3.5 Monte Carlo Tree Search

For applications with a large branching factor, like playing Go, minimax can no longer be used. For such applications, we use the Monte Carlo Tree Search (MCTS) algorithm. MCTS is based on two ideas:

Evaluation by rollouts: From state \(s\) play many times using a policy (e.g. random) and count wins/losses.
Selective search: Explore parts of the tree, without constraints on the horizon, that will improve the decision at the root.

In the Go example, from a given state, we play until termination according to a policy multiple times. We record the fraction of wins, which correlates well with the value of the state.

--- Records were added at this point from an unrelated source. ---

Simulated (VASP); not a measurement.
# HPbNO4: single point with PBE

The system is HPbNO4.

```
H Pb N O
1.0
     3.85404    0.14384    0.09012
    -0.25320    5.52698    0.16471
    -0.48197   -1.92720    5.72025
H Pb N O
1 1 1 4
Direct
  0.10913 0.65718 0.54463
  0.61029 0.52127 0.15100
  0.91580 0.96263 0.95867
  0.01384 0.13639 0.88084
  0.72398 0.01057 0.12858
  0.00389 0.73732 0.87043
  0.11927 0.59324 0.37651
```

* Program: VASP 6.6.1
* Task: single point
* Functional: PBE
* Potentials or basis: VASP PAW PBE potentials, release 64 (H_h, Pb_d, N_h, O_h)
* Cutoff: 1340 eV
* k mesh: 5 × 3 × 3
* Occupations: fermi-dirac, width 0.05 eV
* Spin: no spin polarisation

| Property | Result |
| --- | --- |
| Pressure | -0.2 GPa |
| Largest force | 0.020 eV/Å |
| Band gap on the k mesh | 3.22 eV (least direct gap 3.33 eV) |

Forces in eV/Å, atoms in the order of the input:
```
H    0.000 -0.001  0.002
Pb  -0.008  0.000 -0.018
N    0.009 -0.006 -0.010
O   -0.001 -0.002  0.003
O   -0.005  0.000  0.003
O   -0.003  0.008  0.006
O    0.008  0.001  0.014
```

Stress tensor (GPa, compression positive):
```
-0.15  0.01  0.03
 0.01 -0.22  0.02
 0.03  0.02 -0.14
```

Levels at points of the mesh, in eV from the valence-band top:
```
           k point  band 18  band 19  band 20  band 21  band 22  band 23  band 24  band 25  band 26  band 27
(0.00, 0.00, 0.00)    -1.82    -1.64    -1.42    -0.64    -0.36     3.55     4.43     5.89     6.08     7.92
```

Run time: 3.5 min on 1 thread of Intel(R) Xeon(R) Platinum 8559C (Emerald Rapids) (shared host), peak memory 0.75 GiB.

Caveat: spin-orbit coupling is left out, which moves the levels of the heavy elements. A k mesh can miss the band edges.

Consider the following example:

MCTS Example 1

From the current state we have three different available actions (left, middle and right). We take each action \(100\) times and we record the percentage of wins for each one. After the simulations, we are fairly confident that the right action is the best one. In this scenario, we allocated the same amount of simulations to each alternative action. However, it might become clear after a few simulations that a certain action does not return many wins and thus we might choose to allocate this computational effort in doing more simulations for the other actions. This case can be seen in the following figure, where we decided to allocate the remaining \(90\) simulations for the middle action to the left and right actions.

MCTS Example 2

An interesting case arises when some actions yield similar percentages of wins, but one of them has used far fewer simulations to estimate that percentage, as shown in the next figure. In this case, the estimate of the action that used fewer simulations will have higher variance, and hence we might want to allocate a few more simulations to that action to be more confident about the true percentage of wins.

MCTS Example 3

The UCB algorithm captures this trade-off between “promising” and “uncertain” actions by using the following criterion at each node \(n\):

\[UCB1(n)=\frac{U(n)}{N(n)}+C\times\sqrt{\frac{\log N(PARENT(n))}{N(n)}}\]

where \(N(n)\) denotes the total number of rollouts from node \(n\) and \(U(n)\) the total number of wins for \(Player(Parent(n))\). The first term captures how promising the node is, while the second captures how uncertain we are about that node’s utility. The user-specified parameter \(C\) balances the weight we put in the two terms (“exploration” and “exploitation”) and depends on the application and perhaps the stage of the task (in later stages when we have accumulated many trials, we would probably explore less and exploit more).

The MCTS UCT algorithm uses the UCB criterion in tree search problems. More specifically, it repeats the following three steps multiple times:

The UCB criterion is used to move down the layers of a tree from the root node until an unexpanded leaf node is reached.
A new child is added to that leaf, and we run a rollout from that child to determine the number of wins from that node.
We update the number of wins from the child back up to the root node.

Once the above three steps are sufficiently repeated, we choose the action that leads to the child with the highest \(N\). Note that because UCT inherently explores more promising children a higher number of times, as \(N \rightarrow \infty\), UCT approaches the behavior of a minimax agent.